|Falcons eyeing Johnson, but can they move up again in draft?|
|Written by Admin|
|Tuesday, 24 April 2007 05:57|
ATLANTA (AP) -The Falcons want to turn Michael Vick into one of those regular quarterbacks, a guy who looks to throw the ball instead of just running with it.|
Of course, the transformation would be a whole lot easier if Vick had a go-to receiver on the other end of his passes.
Hmmm, wonder where the Falcons could find that sort of player?
They don't have to look very far.
Calvin Johnson, who grew up in the Atlanta area and spent the last three years at nearby Georgia Tech, sure would look good wearing that odd-looking bird on his helmet. But the Falcons have no chance of landing the all-world receiver unless they jump a few more spots in Saturday's draft.
``Moving up is one of those things that sounds good,'' general manager Rick McKay said. ``Obviously, we've got a local player who is not a good player - he's a great player. So, there will be a lot of speculation with respect to that, but it's not easy to accomplish.''
The Falcons already traded away Vick's highly touted backup, Matt Schaub, just to advance a couple of spots in the draft, moving from 10th to eighth (along with a few other goodies) as part of their deal with the Houston Texans.

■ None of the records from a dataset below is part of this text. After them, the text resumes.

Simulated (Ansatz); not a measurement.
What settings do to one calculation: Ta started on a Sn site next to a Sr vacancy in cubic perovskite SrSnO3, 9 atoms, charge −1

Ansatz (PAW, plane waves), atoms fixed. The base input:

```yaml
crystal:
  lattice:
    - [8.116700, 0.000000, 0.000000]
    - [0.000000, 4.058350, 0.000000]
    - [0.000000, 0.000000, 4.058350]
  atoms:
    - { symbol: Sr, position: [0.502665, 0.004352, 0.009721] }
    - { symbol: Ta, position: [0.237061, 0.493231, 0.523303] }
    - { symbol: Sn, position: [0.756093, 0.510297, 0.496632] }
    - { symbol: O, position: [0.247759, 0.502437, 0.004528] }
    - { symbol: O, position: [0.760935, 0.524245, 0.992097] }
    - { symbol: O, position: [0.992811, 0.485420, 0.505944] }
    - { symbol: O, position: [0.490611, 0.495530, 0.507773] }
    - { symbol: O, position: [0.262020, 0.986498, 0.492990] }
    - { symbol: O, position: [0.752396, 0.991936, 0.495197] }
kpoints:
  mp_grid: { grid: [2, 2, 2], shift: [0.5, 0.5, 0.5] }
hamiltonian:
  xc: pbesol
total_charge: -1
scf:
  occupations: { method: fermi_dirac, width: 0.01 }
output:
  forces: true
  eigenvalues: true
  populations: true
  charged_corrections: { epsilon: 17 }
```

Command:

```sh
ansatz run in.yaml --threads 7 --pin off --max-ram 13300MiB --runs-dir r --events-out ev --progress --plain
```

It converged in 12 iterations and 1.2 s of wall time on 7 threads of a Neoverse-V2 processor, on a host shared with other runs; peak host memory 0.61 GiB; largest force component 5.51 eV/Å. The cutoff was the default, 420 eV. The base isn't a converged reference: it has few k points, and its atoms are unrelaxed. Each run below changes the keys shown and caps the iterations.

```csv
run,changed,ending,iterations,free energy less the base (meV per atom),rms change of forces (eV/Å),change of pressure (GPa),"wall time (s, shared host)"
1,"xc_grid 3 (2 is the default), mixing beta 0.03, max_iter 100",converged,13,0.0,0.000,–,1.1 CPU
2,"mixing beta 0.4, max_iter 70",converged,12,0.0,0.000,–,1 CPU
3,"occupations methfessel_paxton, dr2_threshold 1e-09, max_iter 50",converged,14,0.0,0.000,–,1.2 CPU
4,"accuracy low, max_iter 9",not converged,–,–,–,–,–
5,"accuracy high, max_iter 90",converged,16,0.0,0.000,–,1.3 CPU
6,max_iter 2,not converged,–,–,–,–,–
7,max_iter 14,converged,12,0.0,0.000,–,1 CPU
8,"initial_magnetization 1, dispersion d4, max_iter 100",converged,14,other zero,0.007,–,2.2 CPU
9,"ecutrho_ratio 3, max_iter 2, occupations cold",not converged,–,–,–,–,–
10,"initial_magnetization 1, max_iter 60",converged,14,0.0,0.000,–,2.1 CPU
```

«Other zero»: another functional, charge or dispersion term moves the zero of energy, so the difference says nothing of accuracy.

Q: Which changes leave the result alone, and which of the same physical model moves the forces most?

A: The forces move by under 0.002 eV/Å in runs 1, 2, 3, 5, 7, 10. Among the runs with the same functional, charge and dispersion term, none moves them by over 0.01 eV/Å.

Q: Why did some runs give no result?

There's no way, however, that Johnson will still be available at No. 8, so the Falcons would have to pull off another trade to land the local star, who looks to be one of the best receivers to come along in years.
Johnson towers over opposing cornerbacks (6-foot-4, 237 points), ran one of the fastest times at the combine (4.35 seconds in the 40-yard dash) and has such amazing hands that one college opponent dubbed him ``Spider-man.'' He put up stellar numbers for the Yellow Jackets despite playing all three seasons with a mediocre quarterback, Reggie Ball.
Without question, Johnson is the most jaw-dropping talent in the draft - and it's not a stretch to say he could go No. 1 overall. Not even a report that he admitted to using marijuana is likely to hurt his status.
Johnson, who was raised in Atlanta's southern suburbs, met with the Falcons during the combine but didn't sound as though he was itching to stay at home any longer.
``I just want to become the best player I can as a professional,'' he said.
Maybe that lack of enthusiasm stems from Vick's passing numbers. Last season, No. 7 became the first quarterback in NFL history to rush for 1,000 yards but ranked near the bottom of the quarterback ratings.
``I don't know enough about the Falcons to say whether it would benefit me or them,'' Johnson said. ``I believe I'm good enough to help any team win, but that doesn't mean I'd fit perfectly with every team. I really don't know enough about them to say one way or the other.
Vick's lack of success in the passing game is not entirely his fault. The Falcons have not exactly surrounded him with a stellar group of receivers.
Former first-round picks Michael Jenkins and Roddy White have yet to win the quarterback's confidence, with good reason. Atlanta signed 35-year-old Joe Horn to add a veteran presence to the receiving corps, but he's been plagued by injuries and is clearly on the downside of his career.
``They all have to step their game up, everybody,'' Vick said. ``That is the rule around here: You have to step up your game and take it to another level. That is our motto now. Those guys are working hard in trying to catch every ball they can. We are just trying to get better.''
The Falcons fired Jim Mora and brought in Bobby Petrino largely because they felt the new coach would have more success in developing Vick's passing skills. Petrino certainly ran a dynamic college offense at Louisville, but it's not known if he can have the same success at the pro level.
Besides, there's plenty of holes to fill beyond receiver. The Falcons need lots of help on the offensive and defensive lines. They want to get younger and more athletic at safety. There are plenty of prospects - LSU's LaRon Landry (safety), Penn State's Levi Brown (offensive tackle), Clemson's Gaines Adams (defensive end) - who could still be around when Atlanta picks at No. 8.
None of them would likely have Johnson's immediate impact, but McKay downplayed the idea of leaping even higher in the draft. If anything, he said, the Falcons will likely consider dropping back down before they move up any higher.
The Falcons picked up an extra second-round pick in the deal with Houston, which certainly makes it easier to land another spot in the opening round. That way, Atlanta could address several concerns instead of one glaring weakness.
``Moving up in the first round is very difficult,'' McKay said. ``I think it is more likely to move down than to move up. In our case, we've got a number of players we like up there.''
But one player really stands out.
That guy who's been playing in Atlanta all his life.